Multiclass Classification Analysis and Quality Testing of MADDY (Microtubule Assembly and Disassembly Dynamics model) Output
Published by: Maria S. Kelly - Dima Group @ University of Cincinnati
Details of applied analysis can be found in original publication: https://doi.org/10.1016/j.csbj.2022.01.028
Overview: This script will give a multiclass classification of a given dataset by applying cross validation to several classification and ensemble algorithms in order to compare the predicition accuracy and standard deviation of each method. The SMOTE oversampling technique will be applied in case of uneven class populations. Further quality analysis (confusion matrices, PR, and ROC curves) will be made for selected alorithms of interest.
Procedure:
- User Input: Enter the name of the file containing all features and class labels in the order as they appear in dataset (the header of class labels will be needed in order for the script to identify the correct column). Enter class names and a selection of colors equal to the length of classes for plot parameterization. Use "clf_dict" to select algorithms found to have the best initial prediction.
- Loading Data: Script will attempt to identify number of features automatically. A prompt will allow the users to continue with the classification if the feature count is correct or if a number of features should be removed. Enter feature names to be removed in prompted section to have a new dataframe be generated.
- Feature Distribution: The distribution of each feature will be generated on one saved figure.
- Classification: A repeated stratified kfold was utlized due to the skew found in the datasets of original publication. A list of classifiers used and explanations for parameters used is described in detail in the original publication. SMOTE was also tested using another selection of methods. Two boxplots representing predicition accuracy measurments will be generated.

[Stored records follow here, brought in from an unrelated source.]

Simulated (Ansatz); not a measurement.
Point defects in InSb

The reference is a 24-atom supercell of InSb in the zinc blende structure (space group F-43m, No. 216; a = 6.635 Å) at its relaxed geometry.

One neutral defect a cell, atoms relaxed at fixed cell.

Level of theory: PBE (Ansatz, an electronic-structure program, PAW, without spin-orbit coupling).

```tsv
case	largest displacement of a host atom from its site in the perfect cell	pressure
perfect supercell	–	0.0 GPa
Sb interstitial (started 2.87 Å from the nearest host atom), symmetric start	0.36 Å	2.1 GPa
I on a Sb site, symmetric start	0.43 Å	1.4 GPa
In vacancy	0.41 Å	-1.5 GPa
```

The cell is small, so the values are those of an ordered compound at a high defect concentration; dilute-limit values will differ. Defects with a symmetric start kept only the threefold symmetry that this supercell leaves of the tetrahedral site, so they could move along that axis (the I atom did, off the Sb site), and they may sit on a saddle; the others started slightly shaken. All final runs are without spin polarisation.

- Confusion Matrices: Multiclass confusion matrices will be generated and label based off of the 'class_names' variable listed above. Center value for each unit describe the sum of testing set predictions for all kfolds. Additional values included for the total number of predictions per true class and percentage of true class predictions that unit represents. The colorbar represents strength of prediction success
- PR/ROC Curves: Using the One vs Rest approach, the testing set of the last kfold will be plotted to compare the selection of algorithms listed in 'clf_dict'.